Rugby Union: England makes Scots suffer after the storm
Scotland 20 Tries: Stanger, Longstaff Cons: Lee 2 Pens: Chalmers 2 England 34 Tries: penalty try, Dawson, Healey, Grayson Cons: Grayson 4 Pen: Grayson Drop goal: Grayson
Monday 23 March 1998
THE ecclesiastical extremists of the Keep Sunday Sacred brigade spent 40 heart-warming minutes congratulating themselves on a spectacularly successful recruitment drive yesterday. Fifteen high-profile English sportsmen appeared to have taken a unilateral decision not to work on the Sabbath and, judging by the desperate shortage of atmosphere at Murrayfield, a one-time rugby cathedral criminally reduced to an all-seater morgue, something approaching 68,000 spectators had come out in sympathy.
Sadly for the church and chapel traditionalists, Lawrence Dallaglio and company got modern in the time it took them to suck an interval orange and knock back a swift gallon of isotonic energiser. When England emerged for the second period of a hitherto flat and uninspiring Calcutta Cup encounter with their oldest and most cussed rugby foe, a thoroughly businesslike air had replaced the long Sunday-lunchism of the preceding half.
True, their game-breaking had more of the bludgeon than the rapier about it - the visitors needed an elephantine effort from their tight scrummagers and a penalty try decision from Clayton Thomas to calm whatever wind was to be found in Scottish sails - but as Dallaglio pointed out afterwards, successful international sides do not pick and choose when it comes to scoring crucial points. They take whatever is available and save the theorising for later.

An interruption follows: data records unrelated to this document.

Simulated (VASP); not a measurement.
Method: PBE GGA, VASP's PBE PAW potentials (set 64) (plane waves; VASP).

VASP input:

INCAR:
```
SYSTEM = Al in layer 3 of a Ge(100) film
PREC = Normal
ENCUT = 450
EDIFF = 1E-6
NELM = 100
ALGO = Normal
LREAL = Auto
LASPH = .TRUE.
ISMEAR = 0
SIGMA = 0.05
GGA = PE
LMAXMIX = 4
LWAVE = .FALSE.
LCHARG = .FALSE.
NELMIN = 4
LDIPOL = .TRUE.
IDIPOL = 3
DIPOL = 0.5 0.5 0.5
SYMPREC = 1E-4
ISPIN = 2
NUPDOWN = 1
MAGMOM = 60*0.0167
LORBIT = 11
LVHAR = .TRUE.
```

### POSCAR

"If our disappointment in Paris last month taught us anything, it was that there are huge, self-defeating risks involved in taking things for granted at Test level," said the captain, who set his usual influential example by rolling up his sleeves and volunteering himself for all manner of unglamorous duties in the rough and tumble exchanges. "With all due respect to those who decry the Five Nations' Championship and claim the Triple Crown no longer means a thing, no international victory comes easily. We didn't showboat here and we won't showboat against the Irish in a fortnight. Rugby is fun, yes, but it's at its funniest when you're winning."
While the captain emphasised that English fitness levels were still short of the optimum and also bemoaned the lapses of concentration that set the final scoreline askew, he could take satisfaction in a decisive upping of the ante in the third quarter.
The great All Black teams of the past tended to save their best for the period between half-time and the hour mark and, if it was good enough for them, Dallaglio will happily subscribe to something similar. Once Mr Thomas had decided that the Scottish front row was up to no good as the Red Rose infantry's driving set-piece hit the deck with a resounding splat on 48 minutes, there was never the remotest possibility of a 1990- style upset. Dallaglio and his fellow bicep-flexers knew they were in the pound seats at last and when more scrummaging pressure put Matthew Dawson on route one to the line 14 minutes later, a heavy English victory looked assured.
And, in a sense, it was delivered, too. Austin Healey contributed a slapstick kick-and-chase try 13 minutes from the end - not for the first time, the Scottish midfield was left with a custard pie in its collective face - and, when Paul Grayson left Dave Hilton for dead, slipped inside Gregor Townsend, drifted away from Alan Tait and screamed over the line with Gary Armstrong, Doddie Weir and Cameron Murray in futile pursuit, the smart money was going on a 50-pointer. "They call Grayson ponderous, but he didn't ponder too much once he sensed the gap, did he?" beamed Dallaglio.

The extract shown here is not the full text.